DESIGN PHASE – Teacher Robin Nobles gives Jackson Moats and Garrett Vancampen pointers on sketching floor plans for their tree houses in a Boyd High School math class. Messenger photo by Joe Duty

Hunched over their drawing boards, students scrawl geometric shapes and angles with the help of fixed rulers, plotting out plans for tree houses.

Some have multiple floors and sections, connected by intricate aerial walkways. This is a math class at Boyd High School.

“We had to learn how to draw using perspective so we could learn what shapes and forms look like. Then we started on surface area,” said teacher Robin Nobles.

Nobles has a background in architecture and partnered with geometry teacher Brandon Moore to lead the course, which blends geometry and construction and counts as a math and career technology credit.

Freshmen Drake Heid drew plans Tuesday for a two-story treehouse with a rooftop observation deck. Heid said he’d been inspired by modern architecture and stacked shipping containers.

Devin Prim, another ninth grader, plotted a treehouse split into two sections connected by a walkway. Prim said he wanted to challenge himself to try to design something more than just a square structure.

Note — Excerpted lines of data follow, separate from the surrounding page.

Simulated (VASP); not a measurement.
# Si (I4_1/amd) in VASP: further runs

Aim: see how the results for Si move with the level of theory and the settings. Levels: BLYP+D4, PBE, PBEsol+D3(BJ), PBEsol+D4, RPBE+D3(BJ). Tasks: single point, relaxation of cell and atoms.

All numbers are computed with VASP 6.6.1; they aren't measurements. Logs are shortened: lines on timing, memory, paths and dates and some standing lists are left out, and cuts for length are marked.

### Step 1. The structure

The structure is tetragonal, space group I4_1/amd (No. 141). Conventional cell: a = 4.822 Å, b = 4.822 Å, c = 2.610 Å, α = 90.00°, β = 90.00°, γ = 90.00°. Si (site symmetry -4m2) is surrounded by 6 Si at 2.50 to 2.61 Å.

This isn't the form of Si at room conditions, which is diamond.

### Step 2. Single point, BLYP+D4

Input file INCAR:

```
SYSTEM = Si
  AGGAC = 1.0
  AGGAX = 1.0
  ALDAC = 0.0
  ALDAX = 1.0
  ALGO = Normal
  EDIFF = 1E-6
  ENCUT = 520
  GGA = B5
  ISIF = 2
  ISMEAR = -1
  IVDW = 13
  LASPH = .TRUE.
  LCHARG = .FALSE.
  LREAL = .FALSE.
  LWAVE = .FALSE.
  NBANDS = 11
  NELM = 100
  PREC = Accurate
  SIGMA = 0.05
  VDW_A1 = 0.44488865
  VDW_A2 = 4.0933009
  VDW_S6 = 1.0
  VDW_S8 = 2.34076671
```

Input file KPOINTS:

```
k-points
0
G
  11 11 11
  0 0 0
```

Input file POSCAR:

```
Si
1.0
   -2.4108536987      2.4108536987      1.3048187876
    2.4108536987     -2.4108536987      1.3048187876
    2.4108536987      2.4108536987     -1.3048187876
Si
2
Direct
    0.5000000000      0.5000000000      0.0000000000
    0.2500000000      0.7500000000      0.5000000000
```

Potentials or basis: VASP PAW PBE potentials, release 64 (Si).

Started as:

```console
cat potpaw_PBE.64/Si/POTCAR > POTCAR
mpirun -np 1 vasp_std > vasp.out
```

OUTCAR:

“I felt like everybody else was going to do the square one,” he said. “I figured it would be overused. It’s more challenging, but I’m OK with it.”

Nobles said Principal Dr. Susan Foster had the course at a school she’d worked at before and helped the two teachers come together in late July to plan a curriculum.

The class meets four times a week, twice in Moore’s geometry classroom in the math hall and twice in Nobles’ art room for hands-on instruction that applies to previous lessons.

She’s already seeing students advance past math concepts that would have tripped them up earlier in the semester.

“We had this homework problem where students were asked to center a rug in a room, ‘your rug is this big. What would you need to know and how would you do it?'” she said. “It was confusing for all of them. We came in here and were talking about how to center a door on a wall, and it’s the same exact problem. We kept saying, ‘remember that rug problem? We’re doing the same thing. They didn’t really struggle with it in here.”

Other schools that have been holding the class for several years will have students design and build tiny houses, Nobles said. They’re planning to start small, though, finishing the year with a playhouse project.

“This is our first year, so we wanted to keep it small and simple,” she said.

They’ll put together smaller parts of the playhouse in the art room and finish larger parts of the project in the ag barn, she said. For now, students are just focusing on creating their floor plans.

They’ll also eventually build a model of a treehouse. The class even has branches to simulate actual trees to anchor their model, she said. It’s the first full project the class has worked on, and it’s been a learning experience for all involved, she said.

“[Most of] the six weeks has led up to this,” she said. “Their progress is starting to really show.”